The EU’s first priority must be to secure its own unquestioned survival so that the EU and the Euro become a State with a currency similar to that of other Sovereign issuers. All attempts to circumvent this inescapable logic would only enhance the likelihood of the Euro’s ultimate collapse.
The most recent Working Paper (N° 21) issued by the European Systemic Risk Board outlines a sophisticated proposal for the issuance of European Safe Bonds (ESBies) aimed at creating a Safe European Security whose characteristics would (apparently) be safer than German Bunds, reduce the diabolical “Sovereign – Bank” loop while simultaneously increasing significantly the potential for creating low risk assets that would benefit from a zero weighting in calculating bank capital requirements.

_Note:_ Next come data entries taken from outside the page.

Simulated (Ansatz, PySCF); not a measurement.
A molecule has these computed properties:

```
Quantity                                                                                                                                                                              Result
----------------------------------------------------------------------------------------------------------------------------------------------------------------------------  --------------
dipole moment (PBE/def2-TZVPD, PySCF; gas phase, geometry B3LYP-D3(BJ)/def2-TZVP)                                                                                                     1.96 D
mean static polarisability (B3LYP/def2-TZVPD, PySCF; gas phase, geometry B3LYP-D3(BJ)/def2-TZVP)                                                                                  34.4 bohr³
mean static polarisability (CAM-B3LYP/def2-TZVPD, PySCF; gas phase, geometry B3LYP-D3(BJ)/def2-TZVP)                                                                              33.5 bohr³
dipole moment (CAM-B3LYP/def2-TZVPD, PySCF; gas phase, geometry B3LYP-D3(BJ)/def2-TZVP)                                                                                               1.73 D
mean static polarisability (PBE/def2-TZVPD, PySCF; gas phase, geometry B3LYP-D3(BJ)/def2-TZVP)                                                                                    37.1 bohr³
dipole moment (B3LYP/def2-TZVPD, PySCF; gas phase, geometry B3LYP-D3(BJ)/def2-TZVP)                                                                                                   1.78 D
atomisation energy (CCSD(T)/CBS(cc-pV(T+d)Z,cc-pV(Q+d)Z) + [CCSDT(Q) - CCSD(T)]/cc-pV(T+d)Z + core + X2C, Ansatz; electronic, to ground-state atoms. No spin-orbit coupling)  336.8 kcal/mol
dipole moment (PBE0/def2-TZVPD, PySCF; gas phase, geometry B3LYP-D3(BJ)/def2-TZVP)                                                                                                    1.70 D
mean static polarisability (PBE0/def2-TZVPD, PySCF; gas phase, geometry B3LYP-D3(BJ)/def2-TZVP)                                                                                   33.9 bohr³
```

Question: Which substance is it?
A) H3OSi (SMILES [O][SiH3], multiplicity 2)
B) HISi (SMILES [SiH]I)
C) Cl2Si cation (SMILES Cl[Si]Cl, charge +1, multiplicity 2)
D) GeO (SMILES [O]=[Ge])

The ideas put forward bring creative answers to some of the stumbling blocks that have inhibited until now the issuance of “Eurobonds” (except securities guaranteed by the EU budget or by entities benefitting from the joint and several guarantee of all Member States (EIB) or EMU Members (EMS)).
Indeed, the proposed structure is specifically designed to avoid pooling of liabilities, each country remaining solely responsible for servicing its national debt. It is being achieved in two steps:
1. Creating “asset backed securities” secured by a portfolio of national debt securities.
2. “Tranching” the portfolio into senior (70% ESBies) and junior (30% JSBies) tranches with the intention that the senior tranche should prove less risky than German Bunds!
I will not attempt to contest the mathematical calculations “demonstrating” the level of risk of ESBies but I believe that they fail to consider altogether a major element of risk that is purely and simply ignored: the risk of redenomination.
For as long as the Euro is not viewed as a currency linked to a single “Sovereign”, that means a fully-fledged (federal) State, the risks incurred by a holder of ESBies (senior and junior tranches) remain largely unquantifiable, all the more that if redenomination occurred (especially in one of the main EMU countries) the contagion effect would be magnified leading to the implosion of EMU and a (painful) return to national currencies. Such an event voids all the calculations in the proposal. It also points (intuitively) to the much better position of an investor in Bunds that is likely to suffer far less than an investor in ESBies even after redenomination into “New Deutsche Marks”.
It follows that completing EMU is a precondition of making the scheme viable. On the other hand, if EMU is completed involving political and fiscal integration, then having recourse to such a complex proposal becomes an unnecessary complication. The new “Federal State” could issue unlimited amounts of debt” with the complicity of the ECB. The risk involved by the “foreign” investor would be the likelihood of “devaluation” and for the “domestic” investor the erosion of purchasing power through the phenomenon of inflation. These “Eurobonds” would have largely the same characteristics as US Treasuries to which the paper refers to several times.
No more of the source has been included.